Footfall between May and July was 1% lower than the same period a year earlier, with the hardest hit locations being Wales, the west Midlands and the East of England.
According to the BRC/Springboard-ATCM Footfall and Vacancies Monitor, the UK town centre vacancy rate stood at 11.2% in May.
Falling shopper numbers in the UK were driven by a 1.9% fall in people visiting out of town centres. The number of people entering shopping centres rose by 0.6%.
High streets on average have seen a drop of 2.6% in the last year, with Wales down 9.2%, the west Midlands down 6.6% and the East of England down 6.2%.
The only locations that saw shopper numbers rise were greater London, up 1.6%, the south west, up 0.4%, and Scotland, up 0.2%.
Northern Ireland (17.1%), Wales (13.4%) and the north and Yorkshire (13.1%) recorded the highest vacancy rates.
Stephen Robertson, British Retail Consortium director general, said: “In July, all types of shopping locations saw reduced footfall year-on-year and that was before the effect of this month’s disturbances in England. Fewer people are shopping because households are facing high inflation, low wage growth and uncertainty about future job prospects. But that’s slightly offset by hard-up customers spreading their spending over more but less costly shopping trips. For the quarter, the one per cent drop in shopper numbers compared with this time last year is not great but is actually an improvement on the 1.3 per cent fall over the twelve months before that.
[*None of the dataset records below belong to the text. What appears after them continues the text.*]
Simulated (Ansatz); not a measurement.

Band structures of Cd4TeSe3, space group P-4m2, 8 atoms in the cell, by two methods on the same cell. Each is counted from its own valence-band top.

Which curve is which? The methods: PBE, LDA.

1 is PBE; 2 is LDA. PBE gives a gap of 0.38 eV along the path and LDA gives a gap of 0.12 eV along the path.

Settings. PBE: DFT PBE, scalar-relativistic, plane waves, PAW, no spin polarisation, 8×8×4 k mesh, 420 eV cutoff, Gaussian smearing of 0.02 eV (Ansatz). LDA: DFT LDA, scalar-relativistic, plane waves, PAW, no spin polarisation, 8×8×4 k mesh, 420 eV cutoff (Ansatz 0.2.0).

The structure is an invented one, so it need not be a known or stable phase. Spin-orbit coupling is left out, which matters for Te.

“This is the first time we’ve been able to publish footfall and vacancy figures in this level of detail and it shows stark differences in retail health between some of the UK’s nations and regions. Generally, the parts of the UK where the public sector is a bigger proportion of the economy are the ones where customer spending is most likely to be hit by worries about job prospects and cuts, meaning people are shopping less and more retail businesses are failing. By both measures, Northern Ireland and Wales are suffering particularly badly.”